Boundary conditions (7.20) in new variables take the form

$$\displaystyle \begin{aligned} z(T) = 0,\quad w(T) = 0. \end{aligned} $$
(7.40)

As it follows from Hypothesis 7.1, the right hand side of system (7.38) is locally Lipschitz on Ψ × [0, T]—so, by Cauchy theorem there exists such interval [T 0, T] ⊂ [0, T] that solutions z δ, α(⋅) : [T 0, T] → R n, w δ, α(⋅) : [T 0, T] → R n of system (7.38) with boundary conditions (7.40) exist and are unique on t ∈ [T 0, T]. Moreover, due to continuity of the solutions and zero boundary conditions (7.40), there exists such interval [t 1, T] ⊂ [T 0, T] that

$$\displaystyle \begin{aligned} |z^{\delta,\alpha}_i(t)|\leq \alpha\delta R_w,\quad |w^{\delta,\alpha}_i(t)|\leq \alpha^2\delta R_w,\quad i = 1,\ldots,n,\quad t\in[t_1,T], \end{aligned}$$

where the constant R w is defined in (7.5).
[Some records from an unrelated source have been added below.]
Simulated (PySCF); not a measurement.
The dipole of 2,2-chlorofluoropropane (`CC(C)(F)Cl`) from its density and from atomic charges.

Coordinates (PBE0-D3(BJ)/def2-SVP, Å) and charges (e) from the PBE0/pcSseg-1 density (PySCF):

Let’s now extend the solution further in reverse time (to the left from t 1 on time axis). As the solution is continuous, we can always extend it up to such moment t 0 that either \(z^{\delta ,\alpha }_i(t_0)=2\alpha \delta R_w,\) i ∈{1, …, n} or \({w^{\delta ,\alpha }_i(t_0)=2\alpha ^2\delta R_w,\ i\in \{1,\ldots ,n\}}\) or extend it up to t = 0. If we are able to extend it up to t = 0 without reaching values 2αδR w, 2α 2 δR w (the second case), then

$$\displaystyle \begin{aligned} |z^{\delta,\alpha}_i(t)|\leq 2\alpha\delta R_w,\quad |w^{\delta,\alpha}_i(t)|\leq 2\alpha^2\delta R_w,\quad i=1,\ldots,n,\quad t\in[0,T]. \end{aligned}$$

In the first case there exists such moment t 0 ∈ [0, T] that

$$\displaystyle \begin{aligned} z^{\delta,\alpha}_i(t) \leq 2\alpha\delta R_w,\quad w^{\delta,\alpha}_i(t) \leq 2\alpha^2\delta R_w,\quad i=1,\ldots,n,\quad t\in[t_0,T]. \end{aligned} $$
(7.41)

Let’s consider this case closer.

We introduce a new system of ODEs for functions \(\overline z_i(\cdot )\), \(\overline w_i(\cdot ),\ i = 1,\ldots ,n\)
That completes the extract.